I was trying to select the lens from ThorLabs to collimate the diverging light to around 2 mm. But there seems to be a discrepancy between the size shown in the paraxial gaussian beam data and the semi-diameter of the image surface, which seems to automatically update according to the system design. I also tried to use the merit function GBPS to optimize the beam size, but the result does not seem to be correct according to the layout plot. Could someone explain what is the difference between the two sizes and which merit function to use in order to get the 2 mm collimated beam? Thank you!

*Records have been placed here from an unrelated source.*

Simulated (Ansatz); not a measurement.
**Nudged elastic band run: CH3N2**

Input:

For this configuration, the paraxial gaussian beam data shows that the size of the beam at the image surface is 0.266 mm, which does not match the layout plot, where the semi-diameter of the lens is 3 mm. The size given by the semi-diameter of the image surface seems more reasonable.

Hello Haofeng,



I found two issues with your file. First, the thickness 10.6 mm on surface 0 occurs after the object, but since the beam waist is defined on surface 1, it occurs before the beam waist. Second, the waist size does not correspond to the 0.22 NA divergence in the ray trace. I corrected this with three changes:



Moved the 10.6 mm thickness to surface 1 with 0 thickness for surface 0.



Made surface 2 the stop so the entrance pupil is not located at the object.



Made the waist 0.000789265 mm so the beam divergence angle is equal to the 0.22 NA of the ray trace. (According to formula w0 = lambda / (Pi x Theta0).



With these changes the beam size at the image plane is 1.6 mm  semidiameter, which is pretty close to the ray trace.



I attach a ZAR file of the result.



Kind regards,



David



 



 



 


Thank you so much David, that solves the problem! But I am still wondering why there is still a difference between the semi-diameter of the image surface in LDE and the size of the beam at the image surface in the paraxial gaussian beam data?


Hi Haofeng,



The Paraxial Gaussian Beam Data analysis and the regular ray trace are going to trace through the system differently. The regular ray trace will propagate in a straight line and will not change direction until it comes into contact with another index of refraction. On the other hand, the Paraxial Gaussian Beam can diverge if it is outside the Rayleigh range. 



Another cause for the difference on the image plane is the regular ray trace starts from a point source which has no size. The paraxial Gaussian Beam must start having some size for the waist. 



-Kaleb 


Thank you Kaleb, that perfectly answers my question!